Engineering

When Scaling Google Ads, Say No to State

The Marketing-Tech team recently decided to take a different approach when it came to managing Google Ads and moved away from attempting to mirror everything bi-directionally.

Paul Baecher

Senior Backend Engineer

Key takeaways:

Paul Baecher, senior backend engineer, shares how we successfully managed our enormous volume of Google Ads through carefully engineered Apache Spark jobs. He explains how he solved a myriad of issues on his path to building our effective new ad-management pipeline, and why persistent mutable state is arguably the number one source of complexity in software.

Automating Google Ads

Search engine marketing, specifically Google Ads, is a significant marketing channel for online marketplace. This channel grew so large early on for us that manual management of Google Ads quickly became infeasible.

Luckily, Google Ads offers a comprehensive API to manage accounts, so automation is just around the corner — if you're willing to invest some time into engineering. If you're a growing company, though, one Google Ads account won't be enough to hold all your marketing material, and you'll have to spread out over multiple accounts. This is where things get interesting.

Since the API is inherently based on an account level, it gets more challenging to answer questions that span many accounts, let alone make changes on that scope. Both latency and throughput will quickly spiral out of control when something takes hundreds of rate-limited API calls to complete.

The next logical step would typically be to set up an in-house database that mirrors the data on Google Ads. Queries across your entire performance-marketing operation can then be answered quickly, without any external API bottlenecks. However, what's easily grasped in the physical world can be a real headache in software engineering. One does not simply mirror a database. Having a local copy of Google Ads comes with its own set of challenges and subtleties. Some questions in need of an answer are:

How can we safely change the local database and Google Ads in one transaction?
What if someone manually makes changes on Google Ads, how will they be reflected in our local database?
How do we reconcile conflicts in general?

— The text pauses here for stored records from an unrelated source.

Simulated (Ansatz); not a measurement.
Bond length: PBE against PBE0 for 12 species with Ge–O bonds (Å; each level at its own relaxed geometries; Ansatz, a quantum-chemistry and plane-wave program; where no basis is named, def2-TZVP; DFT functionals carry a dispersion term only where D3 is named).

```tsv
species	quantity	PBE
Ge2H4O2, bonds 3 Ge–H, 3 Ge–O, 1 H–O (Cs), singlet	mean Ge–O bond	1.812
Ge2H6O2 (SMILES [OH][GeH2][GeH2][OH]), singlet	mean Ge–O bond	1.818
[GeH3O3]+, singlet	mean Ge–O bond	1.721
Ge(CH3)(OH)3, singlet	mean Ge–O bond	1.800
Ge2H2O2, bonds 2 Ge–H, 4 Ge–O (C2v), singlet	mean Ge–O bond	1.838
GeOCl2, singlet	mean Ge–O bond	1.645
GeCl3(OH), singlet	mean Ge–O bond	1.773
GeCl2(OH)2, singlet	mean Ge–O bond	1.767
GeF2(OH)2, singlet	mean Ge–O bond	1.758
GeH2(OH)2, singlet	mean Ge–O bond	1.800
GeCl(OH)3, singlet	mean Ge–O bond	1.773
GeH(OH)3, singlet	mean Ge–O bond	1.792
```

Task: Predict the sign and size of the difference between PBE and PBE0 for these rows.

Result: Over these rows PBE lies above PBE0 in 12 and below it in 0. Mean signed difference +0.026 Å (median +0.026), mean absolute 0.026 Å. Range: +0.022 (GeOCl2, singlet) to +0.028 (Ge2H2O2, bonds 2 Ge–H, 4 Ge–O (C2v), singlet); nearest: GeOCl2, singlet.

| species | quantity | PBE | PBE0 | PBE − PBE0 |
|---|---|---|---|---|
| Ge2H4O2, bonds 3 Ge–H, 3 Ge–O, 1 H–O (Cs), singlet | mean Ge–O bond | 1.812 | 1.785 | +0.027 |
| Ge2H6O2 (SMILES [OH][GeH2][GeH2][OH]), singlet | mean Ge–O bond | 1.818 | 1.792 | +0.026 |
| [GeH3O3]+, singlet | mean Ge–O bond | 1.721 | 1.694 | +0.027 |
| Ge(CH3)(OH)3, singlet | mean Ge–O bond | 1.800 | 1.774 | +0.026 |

Stepping back for a moment, the underlying theme here is that we are now trying to keep two data stores synchronized — heterogeneous stores with differing schemas, over a low-throughput and rate-limited channel. Oh, and we don't have full control over one of them. While this problem is relatively difficult even when some of the significant constraints are removed—think of internal master-master replication in distributed database systems— it is close to impossible to nail it in this setting.

The inevitable result is that these two data stores will not be fully synchronized, ever—not even close. For our marketing operation, that means analytical queries will be incorrect, we are trying to make changes on Google Ads that don't make sense, or we simply work with outdated information. To make things worse, experience has shown that the degree of differences tends to grow steadily over time.

Ephemeral state is better than persistent state. Immutable state is better than mutable state. Private state is better than shared state. Bonus points for combining those.

The Marketing-Tech team recently decided to take a different approach when it came to managing Google Ads and moved away from attempting to mirror everything bi-directionally. We'll have a look at one particular subsystem of our performance marketing pipeline and discover how to avoid most of the outlined pitfalls.

Enter the Apache Spark ads pipeline

One main ingredient for search-engine performance marketing is the actual advertisement fragments displayed on top of organic results. At GetYourGuide, we manage these fragments with our ads pipeline. Just like other parts of our marketing machinery, this system used to rely on locally-mirrored information. It kept around a substantial amount of persistent mutable state, exhibiting all of the issues above.

Since we are handling quite a few ads, this system also makes critical use of Apache Spark. The entire business logic is exclusively expressed in Spark. This adds a few more challenges. Many Spark workloads start their life as an ad-hoc notebook, e.g. Databricks, Jupyter, and so on, often hastily thrown together. When, not if, they are put into production, standard engineering practices like testing or general code hygiene are often an afterthought.

When we set out to redesign this bit of our system, we wanted to address both of these issues. Our new implementation should avoid persistent mutable state if possible and lends itself to testability and provide high robustness.

Engineering a Spark workload

Let's talk about state first. Persistent mutable state, especially when shared across multiple systems, is arguably the number one source of complexity in software engineering. With the exception of most trivial cases, state is usually unavoidable. However, the payoff is enormous if we can negate some adjectives in front of state.

Ephemeral state is better than persistent state. Immutable state is better than mutable state. Private state is better than shared state. Bonus points for combining those.

For our new ads pipeline, the inputs are daily reports from Google Ads. These reports are essentially complete data dumps and can be considered pretty much immutable for any given day in the past. The pipeline itself operates in a stateless fashion: All decisions are based on those input reports and some command-line arguments.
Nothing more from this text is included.